Concerns for the health of Olympic athletes and horses competing at the equestrian events were raised after pollution levels hit record highs in Beijing and Hong Kong last week.

Meanwhile, Hong Kong was making arrangements for unstable weather forecast for the first few days of the equestrian events, which begin August 9.

The Hong Kong Kong Observatory told RTHK it will likely rain and a typhoon was possible.

The observatory said yesterday in a statement it will issue additional detailed weather forecasts for the competition venues and has provided seven-day forecasts to help with planning.

A system to measure heat stress — the combined effect of temperature, humidity, wind and solar radiation — has also been set up at the equestrian venue, the observatory said.

Blue Sky Greets Athletes In Beijing

Shi Jiangtao in Beijing – SCMP – Updated on Aug 04, 2008

World athletes arriving in Beijing at the weekend were greeted by bright sunshine and blue skies, raising hopes of more clear air for the capital city in the last four days before the opening of the Olympics on Friday.

The Olympic host city, which has been embarrassed by persistent smog in the lead-up to the Games, basked under clear skies again yesterday, with air quality in the 24 hours to midday on Sunday pronounced “good” by national standards.

The sky was clear for three straight days from Friday after humid smog that had hung over the city for days was cleared by rainstorms and wind.

Beijing has removed almost half of its 3.3 million cars from the road, halted construction work and shut down polluting factories.

Fan Yuansheng, a top pollution-control official at the Ministry of Environmental Protection, said additional traffic and production bans might not be needed to ensure good air quality for the Games.

“Air quality has been fairly good in the past few days after a flurry of contingency measures were adopted. I don’t think we are very likely to see extremely unfavourable conditions.”

Authorities announced a contingency plan last week under which 200,000 more cars would be taken off the road and more than 100 factories closed in Beijing if smog hit again.

About 700,000 cars in Tianjin and 900,000 vehicles in four cities in Hebei would also be banned from the road to ensure clear skies for the Olympics, according to Mr Fan, director of the ministry’s pollution control department.

“I am not saying the plan will not be activated at all, but I don’t expect it. But if we meet extremely bad weather conditions, which worsen air pollution, we will still have to kick in the plan after the approval of the State Council,” he said.

Meanwhile, Premier Wen Jiabao said China was a responsible country and would honour all of its international commitments, including one to host the “green Games”.

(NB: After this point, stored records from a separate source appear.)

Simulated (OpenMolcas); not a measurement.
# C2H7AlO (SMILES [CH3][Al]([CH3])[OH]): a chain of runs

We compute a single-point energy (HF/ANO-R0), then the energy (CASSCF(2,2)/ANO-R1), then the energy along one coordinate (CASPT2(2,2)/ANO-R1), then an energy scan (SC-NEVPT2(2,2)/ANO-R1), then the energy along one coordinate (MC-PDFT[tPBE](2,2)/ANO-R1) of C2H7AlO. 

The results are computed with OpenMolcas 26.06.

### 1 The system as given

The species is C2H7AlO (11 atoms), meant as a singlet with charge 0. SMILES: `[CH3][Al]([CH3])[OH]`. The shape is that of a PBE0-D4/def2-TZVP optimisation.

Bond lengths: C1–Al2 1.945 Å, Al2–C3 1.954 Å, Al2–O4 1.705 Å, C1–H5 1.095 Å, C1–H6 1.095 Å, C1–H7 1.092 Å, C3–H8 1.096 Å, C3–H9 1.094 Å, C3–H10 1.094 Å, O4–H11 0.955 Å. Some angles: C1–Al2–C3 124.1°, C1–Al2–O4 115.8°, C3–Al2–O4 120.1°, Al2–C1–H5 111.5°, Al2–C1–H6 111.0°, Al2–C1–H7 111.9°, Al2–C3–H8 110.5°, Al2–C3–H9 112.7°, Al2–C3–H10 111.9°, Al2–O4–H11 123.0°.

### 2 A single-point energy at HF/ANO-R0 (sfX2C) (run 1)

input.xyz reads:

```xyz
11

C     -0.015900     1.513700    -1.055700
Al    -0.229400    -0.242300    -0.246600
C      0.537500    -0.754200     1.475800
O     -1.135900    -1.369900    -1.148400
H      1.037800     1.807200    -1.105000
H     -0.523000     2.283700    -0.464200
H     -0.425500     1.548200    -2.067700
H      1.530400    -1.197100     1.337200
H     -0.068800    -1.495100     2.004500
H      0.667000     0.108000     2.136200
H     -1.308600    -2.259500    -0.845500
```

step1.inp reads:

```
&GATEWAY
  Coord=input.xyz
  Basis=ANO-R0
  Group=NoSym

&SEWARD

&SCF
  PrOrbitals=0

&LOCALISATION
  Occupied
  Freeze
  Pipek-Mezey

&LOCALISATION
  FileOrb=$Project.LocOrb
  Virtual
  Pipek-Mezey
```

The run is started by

“Beijing will remain clean after the Olympics and the city will be clean for ever,” he said, in an apparent bid to ease concerns that smog would return after the temporary bans for the Games were lifted.

Echoing Mr Wen, Mr Fan said that although many contingency measures to cut pollution were deemed short-lived, authorities would learn from the Games experience to tackle pollution in the long term.

More than a dozen environmental groups in Beijing made a joint appeal yesterday, calling on Beijingers to leave their cars at home on Friday to ensure good air quality for the opening of the Games.

Meanwhile, top officials from the Beijing Meteorological Bureau predicted thunder and rain were likely on the day of the opening ceremony, and warned typhoons could disrupt events in host cities such as Qingdao, Shanghai and Hong Kong.

In Hong Kong, Secretary for the Environment Edward Yau Tang-wah said Hongkong Electric and CLP Power had agreed to increase the use of natural gas during the events in an effort to boost air quality during the Olympics and Paralympics

Face Up To The Foreign Media More Often

Wang Xiangwei – SCMP – Updated on Aug 04, 2008

President Hu Jintao’s rare interview on Friday with a select group of foreign reporters, just one week before the Olympic Games, was newsworthy, but not because Mr Hu broke any news.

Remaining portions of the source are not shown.